Chucky-tools is a modular implementation of chucky (see the paper).
Before you start make sure the following tools are working properly on your machine:
To install chucky-tools run
python setup.py install [--user]
The following steps explain how chucky-tools and basic command line utilities can be used together to obtain functionality similar to the original implementation of chucky. This walkthrough discribes the following steps:
- Creation of global API embedding
- Identification of sinks and sources
- Neighborhood discovery
- Lightweight tainting
- Embedding of functions
- Anomaly detection
Take a look at the joern-apiembedder
tool from https://github.com/fabsx00/joern-tools.
Take a look at https://github.com/fabsx00/joern-tools, especially the joern-lookup
tool.
First, we create an input file of tab separated fields, each represening the node ID of a sink/source. The first field has to contain the ID of the sink/source under inspection (the target sink/source). The remaining fields contain IDs of reference sinks/sources, i.e sinks/sources to which the target is compared later (the limit array). For example the limit array may contain Parameter
IDs of the same type and name as the target parameter. However there are no further restrictions except for the type of the sink/soure which must be the same type as the target node. Of course, the file can have multiple lines.

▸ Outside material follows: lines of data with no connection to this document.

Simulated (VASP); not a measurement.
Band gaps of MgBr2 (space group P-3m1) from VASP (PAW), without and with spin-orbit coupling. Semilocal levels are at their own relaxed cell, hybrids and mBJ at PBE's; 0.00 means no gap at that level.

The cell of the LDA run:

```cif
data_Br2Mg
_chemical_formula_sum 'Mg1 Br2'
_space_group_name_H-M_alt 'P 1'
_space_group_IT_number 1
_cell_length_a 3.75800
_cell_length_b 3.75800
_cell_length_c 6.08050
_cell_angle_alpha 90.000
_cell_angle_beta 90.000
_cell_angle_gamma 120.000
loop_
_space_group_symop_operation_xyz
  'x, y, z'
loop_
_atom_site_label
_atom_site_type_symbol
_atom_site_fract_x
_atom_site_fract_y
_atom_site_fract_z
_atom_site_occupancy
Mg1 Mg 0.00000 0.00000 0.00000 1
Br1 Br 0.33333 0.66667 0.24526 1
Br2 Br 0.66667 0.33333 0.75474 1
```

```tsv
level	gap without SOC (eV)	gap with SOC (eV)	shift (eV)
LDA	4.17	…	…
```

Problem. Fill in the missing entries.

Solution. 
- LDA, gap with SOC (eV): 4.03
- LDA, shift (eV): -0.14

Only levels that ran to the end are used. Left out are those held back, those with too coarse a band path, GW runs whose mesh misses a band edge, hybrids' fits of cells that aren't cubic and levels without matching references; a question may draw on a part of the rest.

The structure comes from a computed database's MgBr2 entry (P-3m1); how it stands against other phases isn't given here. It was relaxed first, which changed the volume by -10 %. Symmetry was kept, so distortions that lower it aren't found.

In short, the input file has the following format:
target sink/source ID | list of reference sink/source IDs (limit array) |
---|
In the following section this file is refered to as $INPUT_FILE
.
This step is about selecting sinks/sources from the limit array that belong to similar functions as the target sink/source, i.e. the neighborhood. The neighborhood is determined by the tool chucky-knn
which outputs the target sink/source along with its n nearest neighbors. In other words, the limit array is reduced to sinks/sources in the neighborhood of the target sink/source. The chucky-knn
tool is applied as follows:
chucky-knn $API_EMBEDDING --n-neighbors $N --file $INPUT_FILE --out $NEIGHBORHOOD_FILE
The tool reads the input file $INPUT_FILE
and produces the output file $NEIGHBORHOOD_FILE
, which contains the target sink/source and its $N
nearest neighbors in the following format
target sink/source ID | neighborhood (reduced limit array) |
---|
Since all sink/source IDs are known by now, we can proceed by extract all statements that are connected to them via data dependences. Note that this is not exactly the same procedure as in the original chucky paper. This is the task of the tool chucky-taint
. However, the input for the taint tool requires a different format and additional information than the previous produced output. The input format of chucky-taint
looks as follows:
statement ID | identifier name |
---|
i.e. a column containing the statement ID for each sink/source and a second column containing the identifier or name of the sink/source are required. To this end, all sink/source IDs of the previous step are written in one column and duplicates are removed:
cat $NEIGHBORHOOD_FILE | tr '\t' '\n' | sort | uniq
Then the two new columns are appended by piping the sink/source IDs into the following command:
chucky-traverse --echo "statements" | chucky-traverse --echo $TRAVERSAL | chucky-demux --keys 0 1 | chucky-translate code --column=2
where $TRAVERSAL
depends on the chosen node types for the sinks/sources, e.g. "statements.defines"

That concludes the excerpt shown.